16 votes

ZFS is crud with large pools! Give me some options.

Hey folks

I'm building out a backup NAS to hold approximately 350TB of video. It's a business device. We already own the hardware which is a Gigabyte S451 with twin OS RAIDED SSD but 34 X 16TB SAS HDD disks. I used TrueNAS Scale and ZFS as the filesystem because... It seemed like a good idea. What I didn't realise is that with dedupe and LZO compression on, it would seriously hinder the IO. Anyway, long story short, we filled it as a slave target and it's slow as can be. It errors all the time. I upgraded to 48GB of RAM as ZFS is memory intensive but it's the IOPs which kill it. It's estimating 50 days for a scrub, it's nuts. The system is in RAID6 and all disks dedicated to this pool which is correct in so far as I need all disk available.

Now I know ZFS isn't the way for this device, any ideas here? I'm tempted to go pure Debian, XFS or EXT4 and soft raid. I'd rather it be simple and managed via a GUI for the rest of the team as they're all Windows admins as well as scared of CLI, but I suppose I can give them Webmin at a push.

I'm about ready to destroy over 300TB of copied data to rebuild this as it crashes too often to do anything with, and the Restic backup from the Master just falls over waiting for a response.

Ideas on a postcard (or Tildes reply)...?

UPDATE:

After taking this thread in to consideration, some of my own research and a ZFS calculator, here's what I'm planning - bear in mind this is for an Archive NAS:

36 Disks at 16TB:

9x16TB RAID-Z2
4 x VDEVs = Data Pool
Compression disabled, dedupe disabled.

Raw capacity would be 576TB, but after parity and slop space we're at 422TB usable. In theory, if we call it 70% usable, I'm actually going to cry at 337TB total.

At this moment, the NAS1 server is rocking 293TB of used space. Since I'm using Restic to do the backup of NAS1 to NAS2, I should see some savings, but I can already see that I will need to grow the shelf soon. I'll nuke NAS2, configure this and get the backup rolling ASAP.

My bigger concern now is that NAS1 is set up the same way as NAS2, but never had dedupe enabled. At some point we're going to hit a similar issue.
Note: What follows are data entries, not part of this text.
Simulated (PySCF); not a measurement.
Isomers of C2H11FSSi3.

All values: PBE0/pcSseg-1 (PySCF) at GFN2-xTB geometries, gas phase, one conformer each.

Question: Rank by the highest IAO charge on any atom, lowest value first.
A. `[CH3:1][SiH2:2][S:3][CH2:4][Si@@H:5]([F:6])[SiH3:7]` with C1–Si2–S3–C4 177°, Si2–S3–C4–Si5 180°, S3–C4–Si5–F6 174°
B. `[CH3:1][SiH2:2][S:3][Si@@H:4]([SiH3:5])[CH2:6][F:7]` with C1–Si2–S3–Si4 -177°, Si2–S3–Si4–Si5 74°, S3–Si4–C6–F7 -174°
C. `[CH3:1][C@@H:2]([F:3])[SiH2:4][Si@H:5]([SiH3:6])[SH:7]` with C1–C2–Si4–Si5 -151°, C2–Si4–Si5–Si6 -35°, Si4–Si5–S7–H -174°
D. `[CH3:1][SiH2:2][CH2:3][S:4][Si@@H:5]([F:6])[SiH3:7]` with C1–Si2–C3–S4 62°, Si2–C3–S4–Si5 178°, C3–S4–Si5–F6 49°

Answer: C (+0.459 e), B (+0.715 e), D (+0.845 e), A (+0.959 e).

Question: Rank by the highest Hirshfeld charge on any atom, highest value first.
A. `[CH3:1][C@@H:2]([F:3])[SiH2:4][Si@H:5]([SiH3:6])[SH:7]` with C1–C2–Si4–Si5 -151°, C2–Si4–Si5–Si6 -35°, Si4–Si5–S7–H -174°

Thank you for all of your help and input.

16 comments

  1. [2]
    Comment deleted by author
    Link
    1. g33kphr33k
      Link Parent
      Shoot me now. I missed that bit =\

      Shoot me now. I missed that bit =\

      5 votes
  2. Turtle42
    (edited )
    Link
    I don't know if I'd want to give up on ZFS just yet. It's benefits are massive, and ZFS is definitely meant for large pools. Something could have happened with the dedupe and compression settings....

    I don't know if I'd want to give up on ZFS just yet. It's benefits are massive, and ZFS is definitely meant for large pools. Something could have happened with the dedupe and compression settings. I'm not smart enough to know.

    I'd suggest posting on practicalZFS, I'd be really interested to see what Jim Salter (site owner, longtime sysadmin) and Alan Jude (ZFS & BSD developer) from the 2.5 admins podcast suggest before blowing away 300TB. They are the beacons of knowledge for ZFS. Good luck.

    10 votes
  3. [3]
    Greg
    Link
    When you say it’s in RAID6, is that using hardware RAID underneath the ZFS pool? If so, that could be a significant source of overhead: ZFS will be optimising based on what it thinks is the...

    When you say it’s in RAID6, is that using hardware RAID underneath the ZFS pool? If so, that could be a significant source of overhead: ZFS will be optimising based on what it thinks is the physical layout of the blocks, the RAID controller will be presenting the block storage in a way it thinks the OS wants to see, and the mismatch between the two may lead to a lot of extra IOPS being burned.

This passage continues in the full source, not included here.